Friday, May 27, 2011

Make an algorithm concurrent with Java thread pool

If you look for the way of making your expensive algorithm faster, you may consider multithreading and concurrency. You can divide your data into the parts and start threads to handle each part concurrently. This looks easy but sometimes there are some additional requisites that you need to obey doing that.

First, is how many threads should you use? This usually depends on some system characteristic. For example there's rather no sense to start 64 threads on the quad-core hosts. This may be reasonable, when you want for example to serve as server socket listener and you want to handle up to 64 requests concurrently. This is sensible way, because we don't assume 100% of CPU utilization for each listening thread - they can wait for data, do some IO, etc. But when you want to parallelize an expensive algorithm, each thread loads usually assigned core maximally.

Thus, to choose appropriate number of threads you need to implement algorithm in the way, that you can change threads count and then test the performance, and look for the best results. According to my tests you'll probably have the best results between CPU_CORES and CPU_CORES*2 values.

Second thing is how to divide data. For example if we have the data of known size and known storage type (like filesystem), we can split it to N parts and start N threads easily. Then wait for each thread and done the job. But this surely depends on the storage type - you know the data size and you can read each part separately. So, it is easy to divide file for eg. 4 parts, start 4 threads and let them read file parts and do the job.

But when you know nothing about the underlying storage type, and you work on plain streams, you simply cannot do that. You can't divide this data without reading full stream, and you obviously shouldn't read whole stream before processing. Firstly, this can significantly decrease performance, because you need to read data twice. Secondly, because you need to store data somewhere (in RAM? in filesystem?) and you quickly can end up without storage space this way.

The solution here is to divide the input for parts of some size and then pass them to the algorithm. The sequential solution would be close to this example:

public void doAlgorithm(byte[] block, int size, OutputStream out) {
}

public void process(InputStream in, OutputStream out) throws IOException {
        int i;
        byte[] buffer = new byte[512*1024];
        while ((i = in.read(buffer))>-1) {
                doAlgorithm(buffer, i, out);
        }
}


The buffer size here is 512 KB, but this should usually depend on the algorithm nature and available memory size.

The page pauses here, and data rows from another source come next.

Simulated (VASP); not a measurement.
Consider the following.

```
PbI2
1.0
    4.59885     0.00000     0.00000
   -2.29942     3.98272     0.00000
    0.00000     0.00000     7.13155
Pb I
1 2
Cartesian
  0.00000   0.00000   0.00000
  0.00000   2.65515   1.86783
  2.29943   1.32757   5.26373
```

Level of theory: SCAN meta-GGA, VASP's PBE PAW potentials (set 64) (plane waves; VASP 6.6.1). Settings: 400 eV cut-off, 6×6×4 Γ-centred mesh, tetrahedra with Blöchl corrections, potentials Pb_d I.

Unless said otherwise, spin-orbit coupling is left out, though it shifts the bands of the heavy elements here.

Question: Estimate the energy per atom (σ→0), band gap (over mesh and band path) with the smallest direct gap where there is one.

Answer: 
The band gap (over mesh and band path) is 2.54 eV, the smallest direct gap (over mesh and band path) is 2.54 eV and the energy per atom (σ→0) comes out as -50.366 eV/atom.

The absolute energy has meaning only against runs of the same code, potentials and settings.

For such written algorithm the optimization by concurrency can be done using thread pooling. Thread pool stores some number of working threads and allows the user to use the thread from the pool to do the job. Why to use thread pool and not to start a new thread for each data block processing? Look for example on this solution, this is one of the worst possible:

public void process(InputStream in, final OutputStream out) throws IOException {
        int i;
        byte[] buffer = new byte[512*1024];
        while ((i = in.read(buffer))>-1) {
                final int size = i;
                final byte buf[] = buffer.clone();
                new Thread(new Runnable() {
                        
                        @Override
                        public void run() {
                                doAlgorithm(buf, size, out);
                        }
                        
                }).start();
        }
}


Why is it so bad? Firstly, because the thread spawning is expensive. It's better to have a ready pool of threads created once, and then reuse the thread, after it finishes previous job. The second advantage is that thread pool should handle and limit of threads count, chosen to best performance results. In this solution, consider what happens when you have very efficient stream read operation, and very expensive algorithm. If data block read takes 0,1s and its processing takes usually 2s, you will probably have about 20 threads run concurrently, because such data amount will be read before first thread finishes processing. Moreover think further and consider what happens if 20 threads run concurrently on your, lets say 4 cores machine. You will probably have a performance boost for 4 concurrent threads, but for 20 there are 5 bunches of 4 concurrently running threads. So the CPU time for each 5 need to be shared. So, we now don't have 2s per algorithm invocation, but closer to 10s. And data still comes with 0,1s speed. For 10s algorithm how many threads we need to serve for such data influx? 100? How long then single algorithm invocation will take for 100 concurrent threads?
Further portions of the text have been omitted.